Town officials weigh tighter rules for gifts policy
As New Canaan officials look to establish controls on the acceptance and use of donations to the town, one key issue they're seeking to address is how residents and organizations should specify the purpose of their gifts.
"If people are giving money to the Food Pantry or to the K9 (program), that's what they want to give to," Selectman Beth Jones said at the Board of Selectmen's meeting last week. "They don't want to throw it at the general fund. ... I think it would discourage them from giving at all."
A proposed policy discussed at that meeting would set specific rules guiding how large a donation must be in order to be reported and how long a department can hold on to a gift before it is deposited in the town's general fund.
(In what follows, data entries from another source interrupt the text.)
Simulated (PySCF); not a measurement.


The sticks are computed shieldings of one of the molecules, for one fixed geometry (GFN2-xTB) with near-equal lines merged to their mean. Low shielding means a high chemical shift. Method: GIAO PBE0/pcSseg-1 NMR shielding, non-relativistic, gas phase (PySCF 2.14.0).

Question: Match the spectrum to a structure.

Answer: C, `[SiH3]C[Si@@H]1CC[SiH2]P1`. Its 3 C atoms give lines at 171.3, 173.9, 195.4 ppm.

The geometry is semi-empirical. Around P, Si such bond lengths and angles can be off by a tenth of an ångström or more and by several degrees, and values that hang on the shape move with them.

Although the selectmen agreed the town lacks a well-defined structure for major donations, a vote on the policy -- which is still in draft form -- was tabled so departments have time to weigh in.
"I think people are very emotional about what they give and they have a strong connection with a department, but there has to be a fine line," First Selectman Robert Mallozzi said. "We want to define what is the authority of the first selectman, what has to go to Town Council" and what would not need approval.
Under the draft policy, which includes practices that already are in use, all gifts would have to be reported to the first selectman, who would be authorized to accept donations between $1 and $5,000 on behalf of the town without Board of Selectmen approval. The board would have to approve gifts between $5,001 and $50,000, and donations in excess of $50,000 would need both Board of Selectmen and Town Council approval.
The policy would also set parameters for naming as a condition attached to a gift and require that excess funds, with some exceptions, be deposited in the general fund in no less than two years.
Police Commission Chairman Stuart Sawabini and Police Chief Leon Krolikowski attended the meeting to express their concerns with the policy. Citing the Police Department's K9 program -- for which the department has been collecting donations since summer 2013 -- the commissioner said staffing issues sometimes delay the use of donated funds.
"It may be two or three years before we get to spend them," Sawabini said. "This (proposed policy) indicates there would be a two-year horizon and that would be unrealistic to us."
The K9 program has been in limbo because the department does not have enough police personnel to dedicate an officer to the job.
Krolikowski noted the commission has been working on its own gift policy for a
"We have a lot of policies internally in the department and we want to make sure that those are consistent with what the town does," he said.
The chief added that seeking approval for every single dollar that is donated could become a burden for potential donors.
"We often will get unsolicited donations," he said. "It's kind of silly that we're rejecting money like that as long as it's been used fiducially."
Mallozzi agreed that having to approve every single gift -- such as a sandwich that was given to a police officer, as Sawabini mentioned -- could be a "cumbersome" process. He was concerned, however, with donations that are too specific and may not benefit the town as a whole.
"It's all wonderful that your departments get recognized with special gifts," he said. "But should that be going that directed or should we ask them to make a contribution to the town so that when the roads are being impaired that there's some offset to it? In other words, it's so directed that the overall town might actually not be as much of a beneficiary of that kind of support as an individual department."
"I get requests all the time from people who would like to donate a tree, a bench for a park," Recreation Director Stephen Benko said.
Money donated to the town toward specific projects is kept at the special projects account, not the general fund, Finance Director Dawn Norton told the board.
Selectman Nick Williams said a more specific policy, requiring funds to be directed to a specific project, would give "some comfort to the donors."